RFR: 8218675: Reduce verification overhead in ClassFileParser

Mon Feb 11 08:44:49 UTC 2019

On 11/02/2019 6:37 pm, Claes Redestad wrote:
> On 2019-02-11 02:50, David Holmes wrote:
>>>
>>> - Symbol names are routinely copied into stack- or heap-allocated
>>> buffers.
>>
>> These changes seem okay. I think you will find that with your changes 
>> as_utf8_flexible_buffer and it's helper as_C_string_flexible_buffer, 
>> are now dead code.
> 
> Yes, I have a follow-up patch to remove these and a few other things in
> the neighborhood.
> 
>>
>>> - In verify_unqualified_name we unnecessarily test to detect non-ASCII
>>> characters: each byte in multi-byte characters will be over > 127, so
>>> it's faster to keep the loop simple. Rewriting as a switch improves it
>>> further (this code is exercised by some internal calls independent of
>>> -Xverify mode)s 
>>
>> I don't see how this can be true. With the switch we will generate a 
>> test for every character against all 6 special characters. With the 
>> existing code we will bail out for non-ascii characters after one 
>> comparison.
> 
> No, the old non-ASCII path only skips over the codepoint and starts
> over, i.e., UTF8::next increments p 1 to 3. There's no bail out
> happening.

But for p 1 we do one comparison then jump to p 3. No p 2.

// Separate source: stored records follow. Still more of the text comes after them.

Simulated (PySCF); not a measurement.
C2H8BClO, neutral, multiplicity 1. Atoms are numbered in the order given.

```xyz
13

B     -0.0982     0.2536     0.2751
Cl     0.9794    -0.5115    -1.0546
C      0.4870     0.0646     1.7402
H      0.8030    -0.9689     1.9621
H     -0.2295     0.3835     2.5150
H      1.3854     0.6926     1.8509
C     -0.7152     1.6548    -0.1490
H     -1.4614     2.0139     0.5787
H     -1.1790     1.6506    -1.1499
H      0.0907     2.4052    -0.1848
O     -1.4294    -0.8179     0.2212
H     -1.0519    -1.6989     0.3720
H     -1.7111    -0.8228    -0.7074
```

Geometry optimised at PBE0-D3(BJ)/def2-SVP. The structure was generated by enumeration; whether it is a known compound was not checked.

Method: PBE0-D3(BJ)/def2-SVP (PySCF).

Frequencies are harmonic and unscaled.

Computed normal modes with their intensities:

> All of the modified UTF8-encoded bytes UTF8::next would skip over will
> have values >= 128 (assuming legal UTF-8, which UTF8::next already 
> assumes), so they can't match the special characters we're looking for 
> anyway, so the switch will never match any of them. Thus the new method
> is semantically equivalent, but measurably faster.

New code compares p1, p2, p3 ... to each of the special characters to 
see that it doesn't match. Or are you saying the switch somehow 
generates a set of range checks rather than comparisons??

David

> /Claes